Proposal: better library management ideas (was: how to checkout proper submodules)

9 Jun 2013

      So, there seems to be a fairly clear majority favor in terms of doing
something I think. The question then, is what. I'm fairly convinced
from Ian's response earlier that submodules *can* be dangerous if
you're using a lot of high-traffic packages, especially the ability to
trample each other might be bad. I could see this happening for base
for example if two people are working on large features and do not
coordinate a merge. Git's own merge facility doesn't suffer nearly as
bad from this problem and we can figure out how we want that to happen
later.

However, it seems like every high-volume package is for better or
worse, intimately tied to GHC. These packages are also the most
problematic to rollback 'in sync' with GHC. As Geoffrey mentioned,
this also becomes even MORE impossible if you use merges without
fast-forwards or rebases, because dates no longer correlate
accurately. These package include base, and testsuite. Probably nofib
as well. In some sense, I agree with Malcolm that 'base' being GHC
only is maybe unfortunate. But maybe it's not (I'll talk more about
this later,) and maybe in the mean time we shouldn't lie to ourselves.

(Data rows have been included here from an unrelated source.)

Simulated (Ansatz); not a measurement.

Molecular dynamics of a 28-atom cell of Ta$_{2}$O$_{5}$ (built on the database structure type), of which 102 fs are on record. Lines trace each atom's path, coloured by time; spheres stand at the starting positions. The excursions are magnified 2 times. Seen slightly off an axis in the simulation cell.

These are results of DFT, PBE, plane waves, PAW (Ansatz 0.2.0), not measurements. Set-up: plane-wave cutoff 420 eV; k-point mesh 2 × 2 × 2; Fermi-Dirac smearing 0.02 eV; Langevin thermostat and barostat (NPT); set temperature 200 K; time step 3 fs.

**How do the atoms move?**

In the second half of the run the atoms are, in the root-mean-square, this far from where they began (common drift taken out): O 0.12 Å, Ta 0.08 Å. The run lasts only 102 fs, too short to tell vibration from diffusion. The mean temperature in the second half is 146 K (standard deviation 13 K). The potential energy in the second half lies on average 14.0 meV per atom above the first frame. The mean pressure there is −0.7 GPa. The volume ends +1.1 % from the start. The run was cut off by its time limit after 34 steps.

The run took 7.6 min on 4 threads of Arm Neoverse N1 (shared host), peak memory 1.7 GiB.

So first off, I'd like to propose something I guess, which seems, to
me, the best approach for one if we want to avoid developer pain with
as many wins as possible in the long run. I hope this doesn't sound
actively radical or anything, but it's going to totally sound actively
radical (though I don't think it is):

--> Let's just put base and testsuite inside the GHC repository
directly. No submodules, no floating repos. Just put it directly
inside and make a super commit, I guess. GHC becomes the de facto
repository. And hey, why not nofib?

I know, I know. People really want to split the maintenance burdens I
guess, and ideologically the Haskell community is all about clean
separation but, please? All of GHC HQ are the de facto maintainers of
this stuff anyway. And as Jan mentioned, testsuite is really *so*
crucial GHC should have it inline. The testsuite is perhaps the most
important of all.

There are other candidates for this treatment too, really. For
example, why is template-haskell, ghc-prim, and hpc split out? GHC is
the only thing that supports them. template-haskell is especially
super-intrusive of an extension to support, and arguably hpc as well.
integer-simple and integer-gmp follow the exact same story. Same with
hoopl and dph. They're all ours. We own them. Just put them all inside
GHC and be done with it. Having active fragmentation in the VCS is not
necessary when there need be none. These packages de-facto ship with
GHC and are very tied to it.

I think people might be really opposed to a mega repository or
something, but honestly? There's less maintenance, cross-package
changes can work correctly and be tracked correctly in terms of
history. It's less work for maintainers. It's less to explain and
frankly, less to mess up. All of this I think is a huge win.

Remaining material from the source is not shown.